One of the biggest complaints I hear when talking with folks about saving using coupons is that coupons are only for processed foods. While I agree that there are loads of processed food coupons out there, there are also deals to be had on healthier, non-processed foods (you just have to work a little harder for the deals!) Here's how to save on organic food:
1. Know your best organic prices on meat and poultry purchases.
Organic meat and poultry are priced much higher than regular meat, so it's so important that you take the time to do a little research and make sure you're getting the best sale prices when purchasing organic meat for your family. Here's an idea of what stock up prices you need to watch for (note that these will vary some by area.)
- Organic Whole Chicken $2.49/lb (compare to $.89-$1.29/lb for non-organic – these prices are pretty regularly found at Costco)
- Organic Chicken Legs $2.99/lb (compare to $.79 – $.99/lb for non-organic – Trader Joes actually has organic chicken legs priced at $2.99/lb this week)
- Boneless Skinless Chicken Breast $4.49-$5.49/lb. (compare to $1.79/lb for non-organic)
- Organic Ground Beef $5.49/lb – $6.49/lb (compare to $2.99-$3.99/lb for non-organic, Aldi carries it for around $5.99-$6.99/lb depending on your area)
Also don't forget to watch meat markdowns on organics. I recently scored organic whole chickens for $.79/lb because they were nearing their expiration date. I went home and immediately cooked them, so we had plenty of organic chicken pre-cooked at an incredible price.
2. Purchase fruit and veggies when they're in season.
You'll find drastic savings on produce when you purchase it during it's peak season. Shop seasonally (find when to stock up over HERE), and make sure to know your stock up prices on produce as well. Here are the prices you want to watch for:
- Organic Apples $1.29 – $1.99/lb (compare to $.99/lb for non-organic – Fresh Thyme and Sprouts actually have organic apples for $.99/lb this week)
- Organic Avocados $1.25
- Organic Berries (strawberries, blackberries, raspberries) $2.98/6 oz container
- Organic Celery $1.49 per bunch (compare to $.79-$.99/bunch for non-organic)
- Organic Cucumbers $.99 – $1.25 each
- Organic Grapes $2.49/lb (compare to $.99/lb for non-organic)
- Organic Lettuce bunch $2 (compare to $1 for non-organic
- Organic Peaches & Pears $1.79 – $1.99/lb (compare to $.99/lb for non-organic)
- Organic Plums $1.99/lb (compare to $.99/lb for non-organic)
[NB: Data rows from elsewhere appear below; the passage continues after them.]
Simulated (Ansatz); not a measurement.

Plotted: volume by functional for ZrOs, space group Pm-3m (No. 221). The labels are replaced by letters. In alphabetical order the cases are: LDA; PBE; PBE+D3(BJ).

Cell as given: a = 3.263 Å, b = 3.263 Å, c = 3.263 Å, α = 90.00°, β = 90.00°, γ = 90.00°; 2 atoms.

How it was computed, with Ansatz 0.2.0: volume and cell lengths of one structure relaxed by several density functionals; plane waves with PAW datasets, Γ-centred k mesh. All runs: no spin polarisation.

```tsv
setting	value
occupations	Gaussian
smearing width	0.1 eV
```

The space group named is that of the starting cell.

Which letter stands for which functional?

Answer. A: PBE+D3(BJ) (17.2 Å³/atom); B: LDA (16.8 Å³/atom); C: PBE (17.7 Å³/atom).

- Organic Potatoes $1.49/lb (compare to $.79 – $.99 for non-organic)
- Organic Red or Yellow Bell Peppers $1.49-$1.79 each (compare to $.79-$.99 each for non-organic, Fresh Thyme has organic peppers for $.99 each this week!)
- Organic Tomatoes $1.49/lb (compare to $.99/lb for non-organic)
Note: I've found the best price by far on organic salad mix at Kroger where they have a HUGE container for $3.99. I eat a salad every day for lunch and this package lasts me about 10 days (and stays fresh!)
3. Shop the frozen section for organic produce.
Organic frozen produce is often cheaper than fresh produce, so if you're looking for something specific check out your frozen organic section before paying too much.
4. Take advantage of Earth Fare, Whole Foods, Fresh Thyme and Sprouts or other specialty grocers if you have them nearby.
While the pricing at most of these stores is typically pretty high on regular groceries, if you pay close attention to their weekly sales flier you can save a bundle. Several of these stores offer extra coupons and bonus perks, so be sure to take a few minutes to check out their websites to see what they offer. Here are direct links to some coupons at these stores you don't want to miss:
Fresh Thyme & Sprouts are my all time favorite stores to find great prices on organic produce (their prices are incredible!), and both stores offer “double ad” sale days on the day the new sale starts. Plan your trips accordingly so you can save on twice as much produce when you're there.
And of course, don't miss the organic savings at Aldi. Aldi has just started a huge line of organic meat, produce, and groceries, and if you don't have time to head to a jillion stores to get every deal you can easily save when you're there.
5. Consider getting involved with a local produce box swap.
You can join a local produce co-op in your area to stock up on local grown organic and produce meat. Not sure how to get started? Go HERE to learn more.
6. Amazon and other online retailers can be great resources for some gluten free and organic foods.
I'm amazed at all the food items available from Amazon, and if you get start using Swagbucks, you can use your “Swag money” to get Amazon items for free! (It does get a little more difficult, but lately I've purchased all my peanut butter from Amazon using free gift cards from Swagbucks, and it's been shipped right to my door with free shipping and no tax. Love that!)
7. Plant a garden.
We've had a tiny garden in our back yard, and with just that little garden we hardly ever have to purchase store bought spaghetti sauces, or even items like green peppers or beans because we grow them in the summertime and freeze them for the winter. Don't forget you can freeze produce when it's in season at the best price so that you don't pay more than your stock up price during the winter months.
8. Make a menu plan.
You can buy all the organic foods in the world, but if you don't create a menu plan and use them, you've spent a lot of money with nothing to show for it. Be sure to make and stick to your menu plan so that what you purchase never goes to waste!
9. Don't waste food.
If you buy something and end up not using it quickly enough, be sure to cook it or freeze it. If you have leftover chicken, freeze the leftovers and use them to make chicken chili. Leftover meat? Save it for Taco Tuesday. When you're paying such a high price for food, you want to make sure every ounce of it gets eaten up!
10. Call your local farmer.
I've heard several folks mention that they're local farmers offer better prices on meat that you purchase directly from them. Consider purchasing a portion of a cow, organic eggs at your local farmer, or poultry from them as well. You'll likely get better quality food at the best price.
11. Know what organic means and when it's worth it.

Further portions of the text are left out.